May Regulatory Dates for Broadcasters – EEO Audit Responses, Comment Deadlines on Emergency Broadcasting Matters, Effective Date for Zonecasting with FM Boosters, LUC Windows, and More

While May is one of those months that does not have any routine, scheduled FCC filing deadlines, there are still a number of regulatory dates and deadlines for broadcasters that are worthy of note.  As detailed below, this includes comment deadlines in several FCC rulemaking proceedings, a response deadline for broadcasters caught in the first random EEO audit of 2024, and the effective date of the FCC’s order allowing FM boosters to originate limited amounts of programming (when interested parties can file for experimental authority to begin such programming).  As always, remember to keep in touch with your legal and regulatory advisors to make sure that you don’t overlook any other regulatory deadlines we may have missed here or ones that are specific to your station.

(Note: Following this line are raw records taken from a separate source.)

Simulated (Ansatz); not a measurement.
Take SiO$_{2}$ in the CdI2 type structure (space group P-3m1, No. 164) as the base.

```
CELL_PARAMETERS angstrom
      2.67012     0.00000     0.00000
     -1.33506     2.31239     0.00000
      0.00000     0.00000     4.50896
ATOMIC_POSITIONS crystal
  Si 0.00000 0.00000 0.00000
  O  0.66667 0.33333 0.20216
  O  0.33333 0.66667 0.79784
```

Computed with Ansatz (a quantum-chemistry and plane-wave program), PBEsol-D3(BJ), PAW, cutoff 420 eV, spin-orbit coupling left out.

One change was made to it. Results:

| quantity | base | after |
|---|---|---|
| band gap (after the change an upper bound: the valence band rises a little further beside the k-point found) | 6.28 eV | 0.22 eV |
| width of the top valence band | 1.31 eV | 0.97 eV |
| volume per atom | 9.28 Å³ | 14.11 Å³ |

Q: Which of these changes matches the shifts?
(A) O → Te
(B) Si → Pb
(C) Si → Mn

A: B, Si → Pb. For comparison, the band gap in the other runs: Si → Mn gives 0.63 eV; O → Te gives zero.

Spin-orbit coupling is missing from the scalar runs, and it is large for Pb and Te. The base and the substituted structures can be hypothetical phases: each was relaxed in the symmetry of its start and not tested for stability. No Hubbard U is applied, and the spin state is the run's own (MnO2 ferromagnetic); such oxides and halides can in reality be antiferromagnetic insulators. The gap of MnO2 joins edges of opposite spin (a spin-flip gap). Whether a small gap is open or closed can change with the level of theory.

May 6 is the deadline for radio and television stations listed in the EEO audit notice released by the FCC’s Enforcement Bureau last month to upload their audit responses to their online public inspection files.  The FCC randomly audits approximately 5% of all broadcast stations each year regarding their EEO compliance.  Audited stations and their station employment units – which are commonly owned stations serving the same area – must provide to the FCC their last two years of EEO Annual Public File Reports and documentation demonstrating that the stations did everything that is required under the FCC’s EEO rules.  See our article here for more detail on EEO audits and how seriously the FCC takes broadcasters’ EEO obligations.

May 6 is also the deadline for reply comments on the FCC’s February Notice of Proposed Rulemaking, in which it proposes to adopt a system to facilitate multilingual alerts for the Emergency Alert Service (EAS).  The FCC proposes that public safety and other groups that originate alerts would be provided pre-scripted, pre-translated alert messages covering various emergencies.  These pre-scripted alerts would be provided in thirteen non-English languages that alert originators can distribute during emergencies to TV and radio broadcasters, cable service providers, and other EAS participants.  Among other questions, the FCC is seeking comment on whether a station receiving these pre-scripted alerts in multiple languages would have to broadcast the alert only in the language of its programming, or whether it would have additional obligations to broadcast alerts in other languages common in its service area. 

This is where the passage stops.